How can you use KPI’s in the legal sector?

Peter Noyce - Menzies Accountant

Peter Noyce – Partner and Legal Sector Specialist

The legal sector has possibly for too long focussed its benchmarking around Lock-up and Profit Per Equity Partner (PEP).

The constituent parts of both of these are vital to forecast trends in the key areas of performance in any legal firm, but perhaps we ought to step away from those equations and understand some other Key Performance Indicators (KPIs) and how that may well make your practice even more attractive to talent (recruitment and retention) and more profitable.
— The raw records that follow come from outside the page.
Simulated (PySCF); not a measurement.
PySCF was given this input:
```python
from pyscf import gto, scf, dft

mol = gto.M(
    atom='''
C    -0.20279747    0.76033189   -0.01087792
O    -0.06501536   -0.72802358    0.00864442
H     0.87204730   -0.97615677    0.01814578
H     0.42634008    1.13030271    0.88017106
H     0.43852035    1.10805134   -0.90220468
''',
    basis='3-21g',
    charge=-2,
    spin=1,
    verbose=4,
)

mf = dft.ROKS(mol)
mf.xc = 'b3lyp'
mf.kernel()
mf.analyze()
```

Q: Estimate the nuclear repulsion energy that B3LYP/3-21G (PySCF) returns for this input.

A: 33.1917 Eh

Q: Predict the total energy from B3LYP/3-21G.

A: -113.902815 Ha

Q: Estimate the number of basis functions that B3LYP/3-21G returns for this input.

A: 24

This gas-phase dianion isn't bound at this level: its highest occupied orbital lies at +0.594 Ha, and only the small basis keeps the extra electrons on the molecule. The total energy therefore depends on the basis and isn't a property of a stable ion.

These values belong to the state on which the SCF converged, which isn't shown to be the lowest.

To put Lock-up and PEP to bed, it is vital that the controls around Debtors and WIP remain, as that is the best way of preserving cash, and PEP is undoubtedly going to remain a headline that all partners have an interest in. That said, in modern day law firms, other factors do come into play due to the increasingly competitive nature of the sector, the increasingly informed client base and technology efficiencies being introduced.

cog and clock

There undoubtedly needs to be a policy on pricing throughout the practice, as this will lead to profitable work and clients. When backed up internally by correct behaviours, this will lead to a more valued work force, as all your key client contacts will be doing the right work at the right rate for the right clients.

It is always evident that getting the pricing right will show through any increased productivity rates, given that time worked on all clients will then be recorded, as there will be a greater expectation that it will be recovered. Again this creates a great work environment and satisfaction for your teams.

Operational KPIs in this area will be:

  • The amount of pricing and collaboration going on internally
  • Productivity rates
  • How accurate and timely prepared people’s time sheets are and done on a real time basis
  • Overall recovery and cash received.


It is increasingly important to understand your own sector specialisms and the positioning of the firm with regard to the clients you are trying to attract, as these will all come together in a pipeline of work that is firstly very identifiable and secondly convertible into real and profitable fee paying work.

This often can be monitored by not just time sheet activity but also the number of file openings, as file openings at an average rate per case equals future fees.

Sector KPIs in this area will be:

  • Prospective fees per service line and the firm as a whole
  • An indication of conversion rates on those prospective clients
  • Good data on the number of file openings
  • The average value of each file opened in each department. This will also greatly assist your finance team and the ability to project cash flows.


Projected cash flow is vital to ensure that any upcoming problems can be dealt with well in advance, rather than uncontrolled panic, and possibly expensive mistakes. This may result in disgruntled partners receiving delayed drawings or none at all or even key suppliers receiving later than expected payments. This is where the Lock-up equation of Work in Progress and Debtors and your finance team being fully empowered to follow through on agreed procedures is vital for the firm as a whole, teams and individuals.

Financial KPIs in this area will be:

  • Lock up in quantum
  • Lock up in days
  • How these feeds into projected cash flows which can vary incredibly from different work types.


Menzies employee icon

I am delighted that the phrase “collaboration” is being talked about more and more in law firms. It is finally being accepted that clients having more than just one partner touch point are more “sticky” to a firm and more profitable. What this also produces is a partner group and other key fee earners working together more collegiately, which will undoubtedly be another important cog in succession planning, or at least identifying talent as it progresses through the practice.

Linking in with activity, productivity and cash is the capacity of the people within the practice when analysed on a team or a whole firm basis, as it is absolutely crucial to ensuring the identification of shortfalls or surpluses and whether you need to recruit or streamline. This will also hopefully ensure that client service and client experience is as you would wish, or at least you being aware of teams that may be short of capacity and, therefore, able to rectify that at an early stage. The benefits here being satisfied clients, but also an effective, valued and well-resourced team that are suitably structured to perform effectively.

People KPIs in this area will be to focus on:

  • Team capacities as monitored by heads of department
  • The amount of collaboration between those teams as monitored by an effective objective setting and appraisal system.

An article that started with an accountant saying that certain numbers were not as important as first thought, has hopefully produced an understanding of where some of the lesser known KPIs can make for a more profitable and also less risky, more valued internally and externally, practice of the future.